No rights, no rules can be absolute

Published February 1, 2003

I am celebrating a 50th anniversary of a great moment in the process of becoming an adult – receiving my driver’s licence. At the time I was learning to drive, I was in university taking Psychology 100.In those days much psychological research was conducted among what were called “the higher primates” (I wonder what they would have made of research among us “other primates”?).One piece of research concerned the process of teaching a chimpanzee to drive a car. Evidently, these primates could be taught the rules about red and green lights. The problem was that they learned the rule as an absolute, and the presence of another vehicle in the intersection when the light was green made no difference. They drove through anyway. The project was abandoned, perhaps because adding the caution “only if the intersection is open” to the message of the green light, was beyond the capacity of the teachers to teach or the learners to learn. Another key learning came from my instructor (my father) about intersections not governed by traffic lights. The rule of that time was that the right of way at those intersections belonged to the vehicle on the right. But my father felt that this was a rule, like red and green lights, which was not necessarily absolute, and he taught me a verse to make the point.

“Here lies Jonathan Jay who died while defending his right of way; he was right, of course, as the day is long, but he’s just as dead as if he’d been wrong.”

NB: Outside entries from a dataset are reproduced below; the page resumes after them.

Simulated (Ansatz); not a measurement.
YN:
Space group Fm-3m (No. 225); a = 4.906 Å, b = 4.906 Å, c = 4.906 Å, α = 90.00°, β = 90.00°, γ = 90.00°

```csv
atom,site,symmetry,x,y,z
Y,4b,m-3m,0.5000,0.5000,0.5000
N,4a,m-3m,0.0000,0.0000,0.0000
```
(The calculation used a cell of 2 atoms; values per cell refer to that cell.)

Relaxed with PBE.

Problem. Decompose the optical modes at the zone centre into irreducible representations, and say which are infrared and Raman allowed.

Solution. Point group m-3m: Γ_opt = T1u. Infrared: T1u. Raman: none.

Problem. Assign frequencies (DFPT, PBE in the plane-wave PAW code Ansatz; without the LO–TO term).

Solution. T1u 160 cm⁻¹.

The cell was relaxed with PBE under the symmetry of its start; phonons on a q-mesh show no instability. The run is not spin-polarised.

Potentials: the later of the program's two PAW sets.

On this anniversary, two simple reflections occur to me. The first is about automobiles and decision-making. In the 20th century, automobiles became the scene of a lot of decision-making. One area is “road rage,” a phenomenon which appears to be on the increase. Another is alcohol and driving, a phenomenon on the decrease. But the word “automobile” tells us a lot. It has the same prefix as, for example, “autonomy.” “Auto” means “self.” When I got my licence, my “self,” my capacity for autonomy and self-expression, took a great leap forward. The point when age forces people to give up that licence is a moment of diminution of autonomy. No wonder so much self-esteem is invested not only in automobiles but also in the way we perform as drivers. And my second reflection follows from that, namely, we are tempted to claim our rights on the road as absolute, and see any concession of right (or right of way) as a defeat. The result of that mindset can be disastrous. We have much to learn from the Jewish tradition of the “law” and the “commentary” on the law. The law is often phrased in absolutes. The commentary is the millennia-old rabbinic tradition of interpretation of the law in the circumstances. Even the Ten Commandments, among the most absolute material in the whole Bible, have undergone this process of interpretation. For example, what does “keeping holy the Sabbath” mean in our time? When we contemplate the prospect of war, what does it mean to say “thou shalt not kill”? If these ancient, timeless and binding claims of God upon us need reflection in each circumstance, what about my claims on others, my rights vis-a-vis others? But even more important, will these lofty reflections actually improve the quality of my behaviour on the road? Archbishop Michael Peers is primate of the Anglican Church of Canada.